The aural and oral nature of poetry come natural to me and continue to influence in my work.  Even when revising poems that I may never read to an audience or record, I read them aloud to see/hear if the music and voice I hear in my head are translated effectively on the page.  At various readings, a number of people suggested that Kentucky Curdled would make an interesting performance. Before adapting the poetry for a script or looking at anything on stage, I heard it first, so I wanted a recording or audiobook to be the next stage of development for the work.

When I first heard one of the final stages of the recording, I experienced it differently as well.  I have recorded a number of times before and am used to hearing my voice recorded, but this was different.  It affected me.  This caught me by surprise because I am the writer and was the one in the sound booth.  All that I can say is that this project feels to have a life of its own, and I am blessed to be a part of it.

I agree that there is some “ease” in digesting the project audibly.  Something about the sound ushers you through the pain.  That was not at all intention, but I am most grateful for it.  That is part of the magic of poetry for me. It is a multi-dimensional language in whatever language it is spoken or written.

I purposefully chose not to have a lot of music and background in the project.  I wanted the sparseness to reflect the time period. I also wanted the raw feel of the project.  The final product is reminiscent of an old school radio listen where the family is gathered around and glued to their seats until the story is finished.  It is a sacred and powerful space that our culture has lost. I hope that this project revives some of the power and fellowship of those kinds of moments.

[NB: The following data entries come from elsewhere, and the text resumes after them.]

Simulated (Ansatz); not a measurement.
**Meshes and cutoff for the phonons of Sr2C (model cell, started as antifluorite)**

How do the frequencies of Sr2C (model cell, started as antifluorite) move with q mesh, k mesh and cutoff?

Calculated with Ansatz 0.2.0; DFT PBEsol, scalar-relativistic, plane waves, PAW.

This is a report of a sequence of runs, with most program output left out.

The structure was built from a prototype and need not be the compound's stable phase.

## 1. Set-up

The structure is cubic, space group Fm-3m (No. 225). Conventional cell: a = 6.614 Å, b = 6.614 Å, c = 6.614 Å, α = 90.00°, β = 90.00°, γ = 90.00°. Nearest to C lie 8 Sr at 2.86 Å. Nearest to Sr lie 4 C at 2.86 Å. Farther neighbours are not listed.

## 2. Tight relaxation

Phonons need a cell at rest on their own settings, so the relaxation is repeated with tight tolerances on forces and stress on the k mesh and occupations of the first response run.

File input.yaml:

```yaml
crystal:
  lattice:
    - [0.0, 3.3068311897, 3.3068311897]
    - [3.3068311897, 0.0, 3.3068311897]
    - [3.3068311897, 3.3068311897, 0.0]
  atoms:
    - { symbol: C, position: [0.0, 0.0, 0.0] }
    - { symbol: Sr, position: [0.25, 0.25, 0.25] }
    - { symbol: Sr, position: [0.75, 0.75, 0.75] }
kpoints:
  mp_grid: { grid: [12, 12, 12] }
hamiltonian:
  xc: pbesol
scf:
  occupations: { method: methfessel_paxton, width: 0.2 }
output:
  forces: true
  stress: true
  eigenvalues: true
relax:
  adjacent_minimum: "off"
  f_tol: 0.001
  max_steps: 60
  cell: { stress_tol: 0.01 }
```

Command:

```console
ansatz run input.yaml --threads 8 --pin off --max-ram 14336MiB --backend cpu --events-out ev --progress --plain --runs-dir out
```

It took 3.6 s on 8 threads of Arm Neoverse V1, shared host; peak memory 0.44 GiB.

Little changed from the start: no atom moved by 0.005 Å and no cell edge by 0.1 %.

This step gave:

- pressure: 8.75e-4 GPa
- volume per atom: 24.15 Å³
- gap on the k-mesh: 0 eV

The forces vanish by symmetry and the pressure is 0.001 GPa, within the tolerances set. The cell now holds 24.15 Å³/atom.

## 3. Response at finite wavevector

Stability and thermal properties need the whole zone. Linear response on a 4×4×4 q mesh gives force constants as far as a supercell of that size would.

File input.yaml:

10.)   The processional unfolding of the character Rachel is at the core of the sequence. Rachel kills her child because he is “too black”. We read in “Beulah”, an interrogation of “black”. How black is “too black”: “ass-black”, “ink-black”? We are asked to consider what the linguistic focus is actually masking: the invisibility of white.  We hear from Rachel. In the poem “Rachel:” we listen to her monologue: “What you ‘spect me to say?  Sorry? / Sorry was snatched from me the day / the devil yanked me from my mama’s bed, / from her arms. // Before I could even see my own blood, / the devil seent it, / snapped my body like a twig / as kindling for his fire. / He broke me, bed me, / come with 12 different faces.”  How did working the violence of your family history affect you? How do you believe language has to shift in order to illuminate and make visible the “white” dialogue? How much do you think that the linguistic component of racism constructed in language has shifted from Rachel’s voice to the present? What steps do you believe we have taken and which ones are we missing?

As a person of color growing up in the United States, “white” is always visible in everything. What you describe as the “’white dialogue” is always loudly audible and remarkable for me as a person of color. Part of the intention behind Kentucky Curdled is that it is not at all matter-of-fact or simple. Such circumstances are never that black and white, right and wrong with regards to the human brain, human behavior, and trauma. Add the intensity of slavery, oppression, and racism on top of that and the “matter” is all the more complex.  I don’t believe any of us can fully understand such matters, but we have to try.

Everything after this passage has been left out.